Mbot, doing his own shopping at The Phoenix Children’s Museum. Fortunately, he won’t be out on his own for many, many formative years.
Over the weekend, I read an article by author Matthew Salesses about revising, and how to know when a piece is done. In “Take the Horn Out of Your Mouth,” Salesses recommends that young writers submit to their best chances first (read: those with the lowest standards)–because once its out the door, they will keep revising and–quelle surprise (not his words)–it will get better.
He’s right. At least in my case.
A few days after I read the article, I faced a deadline for a local SCBWI (Society of Children’s Book Writers and Illustrators) conference registration. I filled out the forms, and then the manuscript evaluation forms, wrote the requisite checks, and confidently pulled “Magnolia Squeakyface and the Gloppy Bloppo” up on my screen to print two copies of the 780-word manuscript to include. I had not planned to revise it. It had been finished six weeks before.
I’d already sent it to eight carefully chosen agents, behind a carefully crafted query letter. I’d already gone through a months-long writing process: write, revise. Feel good. Let sit. Read aloud. Feel bad. Revise. Revise. Feel good. Let sit. Read aloud. Feel bad. Revise. Repeat. Etc., etc.
But rereading over the weekend, after a six-week roosting period and four polite rejections (I love how quickly agents respond these days), I found myself asking a few questions about my characters’ knowledge and motives. 1. How does the dad know what a gloppy bloppo is? 2. Why does Magnolia’s brother, Newton, call his baby sister “Squeakyface?” 3. And why does he play with her at the end, instead of try to kill her?
It turns out, the answer to all three questions can be answered in one question about my own motives: it was convenient.
Don’t get me wrong: the story worked. I’d already run the manuscript not only by the bots, but by several writers/mothers/friends, and it had gotten thumbs-up all ’round. But it wasn’t perfect. There were these pesky small issues that kept it from being 100% believable, 100% satisfying. And so I attacked each issue one at a time, eliminating anything that was present mostly because it was convenient.

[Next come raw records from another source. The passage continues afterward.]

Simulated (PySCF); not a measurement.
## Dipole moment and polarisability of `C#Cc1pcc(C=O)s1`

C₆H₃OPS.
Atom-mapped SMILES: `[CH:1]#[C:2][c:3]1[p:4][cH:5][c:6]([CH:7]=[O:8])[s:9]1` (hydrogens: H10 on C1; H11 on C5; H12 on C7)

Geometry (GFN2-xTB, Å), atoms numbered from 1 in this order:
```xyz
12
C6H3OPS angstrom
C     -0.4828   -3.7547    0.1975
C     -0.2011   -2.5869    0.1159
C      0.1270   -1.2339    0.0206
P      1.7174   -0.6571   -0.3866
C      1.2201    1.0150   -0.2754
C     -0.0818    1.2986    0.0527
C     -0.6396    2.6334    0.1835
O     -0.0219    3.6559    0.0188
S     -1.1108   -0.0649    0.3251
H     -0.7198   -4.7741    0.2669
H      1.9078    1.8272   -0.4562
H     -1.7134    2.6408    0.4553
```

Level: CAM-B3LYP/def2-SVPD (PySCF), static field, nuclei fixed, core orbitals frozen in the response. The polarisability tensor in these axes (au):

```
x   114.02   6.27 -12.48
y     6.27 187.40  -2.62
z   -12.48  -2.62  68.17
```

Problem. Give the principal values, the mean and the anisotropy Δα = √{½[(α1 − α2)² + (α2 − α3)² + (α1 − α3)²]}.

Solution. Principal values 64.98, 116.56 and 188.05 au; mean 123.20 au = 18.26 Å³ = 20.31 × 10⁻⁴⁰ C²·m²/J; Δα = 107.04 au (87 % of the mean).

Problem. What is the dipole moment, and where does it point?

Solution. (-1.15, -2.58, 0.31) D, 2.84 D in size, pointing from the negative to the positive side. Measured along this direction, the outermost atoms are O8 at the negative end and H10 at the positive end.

The process was like–as I’ve found fiction writing always is like for me–putting together a puzzle, but a puzzle in which I was simultaneously creating the pieces and fitting them together, consulting the picture on the top of the box, an image I could not quite see clearly even when squinting.
By the time I printed it out in the coffee shop on the day of the deadline, it had slimmed down by fifty words. It had lost the word “Squeakyface.” It had gained another fun-to-say nonsense word. The dad didn’t, in fact, know what a gloppy bloppo was, and Newton had more incentive to play with his baby sister instead of kill her. Assonance, alliteration, internal rhyme, and rhythm had risen–and I have found, in many rereadings of many picture book classics–that these characteristics contribute to the magnetic force of a story–the invisible, often unpin-downable reason a set of seven hundred words isn’t just entertaining, but unforgettable.
I sent it out the door on Monday, feeling that if it wasn’t perfect, it was at least one degree of magnitude better than it had been three days before.
Incidentally, the same day, I found myself talking with another mother who was lamenting the fact that she hadn’t had her oldest, now in high school, repeat kindergarten. Not for the scholastic performance factor, but for all the other ones.
“Can I have a do-over?” she asked, laughing, repeating the famous Billy Crystal line from City Slickers.
The answer, of course, is no.
That afternoon, after a long day of revising, actually mailing, and momming, I received an email from a writer friend, which included a ridiculously timely quote from Kurt Vonnegut:
Artists are people who say I can’t fix my country or my state or my city, or even my marriage. But by golly, I can make this square of canvas, or this eight and a half by eleven piece of paper, or this lump of clay or these twelve bars of music, exactly what they ought to be.
I’m still not sure Magnolia’s exactly what she ought to be. But I’m sure I’ll get a second chance to make her that way. And a third, and a fourth, and a fifth, if that’s what it takes. That’s one reason I love her and need her. Because I can’t revise my children once I’ve sent them out the door.